How IT pros could sway US '08 election

IT professionals say the economy, war, immigration and national security are the nation's most important issues, according to CompTIA survey

IT professionals unhappy about the state of the union would be wise to vote in the 2008 presidential election, according to research released by CompTIA, because this 12 million-strong group of educated workers could influence the outcome.

By sheer number alone, IT professionals in the US could sway this year's presidential election, according to a recent survey of 600 IT workers conducted by the Computer Technology Industry Association and Rasmussen Reports. The IT industry is comprised of 12 million professionals, CompTIA says, outnumbering workers in the mining, farming and construction industries combined.
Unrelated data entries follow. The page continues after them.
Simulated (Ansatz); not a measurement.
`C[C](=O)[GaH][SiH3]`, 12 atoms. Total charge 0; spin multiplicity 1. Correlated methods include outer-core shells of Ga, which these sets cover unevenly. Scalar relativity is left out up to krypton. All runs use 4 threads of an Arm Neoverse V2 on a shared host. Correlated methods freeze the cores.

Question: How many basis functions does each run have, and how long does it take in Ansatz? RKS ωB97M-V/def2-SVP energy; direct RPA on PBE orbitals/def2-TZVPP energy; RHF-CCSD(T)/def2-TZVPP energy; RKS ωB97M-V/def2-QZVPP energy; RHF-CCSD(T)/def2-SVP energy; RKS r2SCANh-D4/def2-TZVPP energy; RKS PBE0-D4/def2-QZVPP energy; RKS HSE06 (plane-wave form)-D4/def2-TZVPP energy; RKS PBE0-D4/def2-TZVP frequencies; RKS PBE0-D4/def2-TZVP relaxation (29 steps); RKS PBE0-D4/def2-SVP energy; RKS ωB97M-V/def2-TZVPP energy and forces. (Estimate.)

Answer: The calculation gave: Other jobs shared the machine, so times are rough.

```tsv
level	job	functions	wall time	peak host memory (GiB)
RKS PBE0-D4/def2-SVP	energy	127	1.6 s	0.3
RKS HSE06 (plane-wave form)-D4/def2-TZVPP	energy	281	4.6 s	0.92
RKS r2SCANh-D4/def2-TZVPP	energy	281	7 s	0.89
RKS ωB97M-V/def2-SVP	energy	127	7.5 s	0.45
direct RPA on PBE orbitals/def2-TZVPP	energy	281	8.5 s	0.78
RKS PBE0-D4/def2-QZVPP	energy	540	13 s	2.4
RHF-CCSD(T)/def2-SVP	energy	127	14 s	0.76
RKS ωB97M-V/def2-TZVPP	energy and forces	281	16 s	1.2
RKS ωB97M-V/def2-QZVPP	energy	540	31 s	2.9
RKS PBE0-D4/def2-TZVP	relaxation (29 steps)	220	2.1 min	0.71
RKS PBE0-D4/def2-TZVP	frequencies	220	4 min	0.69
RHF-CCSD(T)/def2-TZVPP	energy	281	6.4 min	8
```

"The findings point to a potent political force, which the campaigns have to reckon with," said Roger Cochetti, group director of US Public Policy for CompTIA, in a CompTIA report.

The survey, which took place before the early March primaries, revealed that the group of IT professionals eligible to vote is larger than previously estimated and more politically active than believed to be in the past.

"IT workers matter because they are bright, well paid and most importantly can swing the vote," Cochetti stated. "It's bigger than almost all earlier estimates, and far more politically active than most pundits had thought."

This group of voters tends to be young, educated, independent, politically motivated -- and lean conservative. For instance, more than one-third of those polled identified with the Republican political party, while 39 per cent said they considered themselves conservative. About one-quarter said they were affiliated with the Democrat party and 24 per cent called themselves liberal. About 40 per cent checked "other" when questioned on political parties and 36 per cent referred to themselves as moderate. The results also show that close to one-third of those surveyed have contributed to a presidential campaign online.

As for candidates, Senators John McCain and Barack Obama would win the majority of votes among IT workers polled, with each garnering 29 per cent. Senator Hillary Clinton was cited by 13 per cent, former Arkansas Governor Mike Huckabee won over 11 per cent, while Congressman Ron Paul earned a nod from 9 per cent of those polled.

Among the criteria IT pros say is important for a candidate, specific policies resonated the most with 27 per cent of those polled. One-quarter said a candidate's vision could lead them to support them, and 16 per cent relied on previous experience to determine who to support. Just 1 per cent indicated that candidates must be concerned about the tech sector to win their vote.

In terms of national priorities, close to 40 per cent of IT workers polled said the economy is the most important issue facing the next US president, while 18 per cent find the war in Iraq a major concern. Fifteen per cent noted immigration as a pressing issue for the nation's next leader, and 14 per cent said national security topped the list. Issues such as government ethics and corruption (6 per cent), healthcare (4 per cent) and social security (1 per cent) are also on IT pros' minds for the next election.

CompTIA says education and income gives IT pros an edge when it comes to candidates looking to win their votes. The survey shows that more than 70 per cent of high-tech voters earn between US$60,000 and more than US$100,000 annually, and about three-quarters are aged between 18 and 49, with about 24 per cent aged between 50 and 64. The IT voters surveyed are mostly male (77 per cent) and white (74 per cent). Close to 100 per cent graduated high school, with 25 per cent attending college, 46 per cent graduating college and 26 per cent completing graduate degrees.

"We've seen all the presidential hopefuls stop in Silicon Valley, stumping for votes. It's clearly a large and well-off group of independent-minded voters, whose loyalty is up for grabs," Cochetti added.